Is this the year the housing market cools down?

By Emily Hamann

Is 2019 finally the year that Whatcom County’s housing market cools down? After years of seller’s market, with low inventory and ever-higher prices, there are some signs that market might start to balance out in the coming year.

The end of last year held a clue. Prices in the fourth quarter of 2018 actually decreased over quarter three.

“That’s the first time that’s happened in several years,” Troy Muljat, managing broker of the Muljat Group Realtors, said.

“We have been in a bit of a hyper market, somewhat of a frenzy the last couple years,” Muljat said. That market was fueled by low interest rates, solid demand and low inventory. But that’s finally starting to shift, Muljat said.

“We are seeing signs that that is starting to change,” Muljat said. “Which we feel is healthy for the market.”

Over the past 70 years, Muljat said, home prices have increased, on average, just 4 percent a year.

Recently, they’ve been going up much faster. This year and the next, however, there are a few factors that could begin acting on the market, bringing back into balance.

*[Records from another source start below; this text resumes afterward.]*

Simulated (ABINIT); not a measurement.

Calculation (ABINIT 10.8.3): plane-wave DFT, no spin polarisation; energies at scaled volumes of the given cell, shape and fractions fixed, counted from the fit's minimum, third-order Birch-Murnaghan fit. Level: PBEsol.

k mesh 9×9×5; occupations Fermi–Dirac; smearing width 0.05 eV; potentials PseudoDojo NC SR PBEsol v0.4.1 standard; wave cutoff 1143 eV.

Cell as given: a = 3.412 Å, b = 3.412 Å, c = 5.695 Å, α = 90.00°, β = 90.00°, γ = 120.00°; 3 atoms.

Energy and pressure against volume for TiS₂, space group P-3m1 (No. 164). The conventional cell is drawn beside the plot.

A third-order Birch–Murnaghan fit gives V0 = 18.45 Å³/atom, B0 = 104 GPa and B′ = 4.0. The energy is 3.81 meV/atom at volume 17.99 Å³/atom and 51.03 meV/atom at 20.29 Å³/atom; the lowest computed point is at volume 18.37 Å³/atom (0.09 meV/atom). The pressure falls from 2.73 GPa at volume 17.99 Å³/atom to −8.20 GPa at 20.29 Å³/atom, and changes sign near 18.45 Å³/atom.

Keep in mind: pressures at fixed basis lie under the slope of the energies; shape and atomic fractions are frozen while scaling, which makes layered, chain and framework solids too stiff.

Last year interest rates began to rise, which reduces every homeowner’s buying power.

“Rising rates is a headwind for real estate in general,” Muljat said.

At the same time, Whatcom County wages haven’t increased at the same rate that homes have.

“The increases that we’ve had, when you graph them out and look at them, they’re just unsustainable,” Muljat said.

The coming year could be a turning point, which brings the market more into balance.

While prices might level out, Muljat said, inventory will still likely be an issue.

“We still have very low amounts of inventory in Whatcom County and that has driven values up,” Muljat said.

Since the recession fewer homes have been getting built. Many developers went out of business during the recession, and even fewer could get financing to build projects. That caused a lag in new construction. At the same time, land is getting scarcer and more expensive, so fewer projects are penciling out for builders.

“We have to go up and not out,” Muljat said.

That low inventory will probably keep prices strong, if just increasing at a slower rate.

“I expect some increase in 2019 in home values still,” Muljat said. “But not the increase we’ve seen.”

For the past several years, the rental market has been much the same story as the homebuying market.

“The rental market is a lot of the same,” Muljat said. Muljat also owns Landmark Real Estate, a property management company.

The rental market has also had to deal with low inventory for a while, but a few major apartments complexes built in Bellingham in recent years have helped move the needle slightly.

“We’ve seen a lot of supply of rentals built in the market,” Muljat said.

Nationally, Muljat said, about 37-38 percent of the population rents. In Bellingham, half of the population rents. That’s a lot of demand for rentals.

“I think we’re seeing more supply come into the market,” Muljat said. “And so we’ve seen the market soften in places in some parts.”

A slowdown in the homebuying market can also loosen up some inventory in the rental market, as more people are able to buy a homes and move out of their rentals.

“We see more opportunity for first time homebuyers coming into the market,” Muljat said.

For the past three years, Muljat said, it has been difficult for first-time homebuyers to enter the market. There has been so much competition, with many properties getting multiple offers.

As the market slows down, it might actually loosen up more inventory, as people will be more willing to sell their house, because they’ll be easier able to find a new house to move into.

“It froze some of those people from selling because of the frenzy in the market,” Muljat said. “A more normal market is better for everyone.”

“We expect 2019 and 2020 to be a good time for people buying a home and selling a home,” Muljat said.